5 comments on “More Desert

  1. “Evict my pride and entitlement from my soul. Let me awake from this gritty dream more like You.”
    mmm. i like this part especially. it’s very powerful.

    • Thanks, Coop. Sometimes powerful words result in painful realizations as I’m finding out. But I’m grateful that God continues to keep me here in this desert to show me more of His heart for me.

      (Also, no ‘M’ word in the desert!)

  2. hmmm. I like this. I have come across your blog before, and I find myself here again tonight. 🙂 I don’t know how I came across it again. haha. But I’m glad I did.

    I love the transparency that people can share with their hearts and what the Lord is doing, or where He is leading. I think it’s so hard for people to be “raw” on the outside in our everyday life, but in this blog-world, people can.

    I definitely relate to your blog as well. I feel that I have found myself in this desert season for so long. I have moments of joy and victory, but overall, I feel the Lord is far too silent. I never doubt that the Lord has left me or anything, I think I struggle most with His silence. I know the Lord speaks to me, and I know I can hear it, but I just feel like it’s a few and far between thing, but your blog before, talking about getting to know HIM is the key. And it’s something that I KNOW I should do, and it really is an essential thing to my walk with Him, but so hard to do. I’m a person who needs eye-contact over a cup of coffee. 🙂 haha. Maybe in heaven I can do that with God. I bet His coffee is GOOD!

    Anyway. I love your blog, and I’m glad I stumbled across it again tonight. I’ll probably be stopping in here and there.

    I love your heart as well. It’s beautiful. I think I see the most beauty in the things that are more authentic and raw. Honesty. Thank you for being open. 🙂

    -Dre

    • Dre, thanks so much for your kind words and your encouragement! I’m so glad you like my blog. It’s a huge risk for me to be writing about my heart and I am trying to live out this risk in my real life as well!
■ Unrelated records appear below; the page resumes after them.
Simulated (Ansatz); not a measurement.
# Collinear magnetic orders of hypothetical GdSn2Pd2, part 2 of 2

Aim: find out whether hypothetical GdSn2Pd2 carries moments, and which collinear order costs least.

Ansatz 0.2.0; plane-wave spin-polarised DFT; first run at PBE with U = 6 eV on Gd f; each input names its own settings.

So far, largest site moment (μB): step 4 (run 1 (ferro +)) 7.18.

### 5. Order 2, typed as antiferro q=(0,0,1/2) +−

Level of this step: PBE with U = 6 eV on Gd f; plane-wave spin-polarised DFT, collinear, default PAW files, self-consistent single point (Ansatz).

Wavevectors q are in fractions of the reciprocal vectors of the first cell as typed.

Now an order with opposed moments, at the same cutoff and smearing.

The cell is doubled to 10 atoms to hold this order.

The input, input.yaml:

      The desert can be a lonely place. Sometimes the sandstorms of life distract us from the voice of our Father. It’s hard to stay in the desert feeling lonely while crying out for answers. You know my thoughts…get to know Him to learn His voice and His heart. The more I dive into Scripture and actively pursue God, the more real He seems to me. It’s been an enrichening journey so far. So grab a cup of coffee and make some eye-contact with Scripture! =)

      And I bet you’re right…coffee in heaven will be awesome!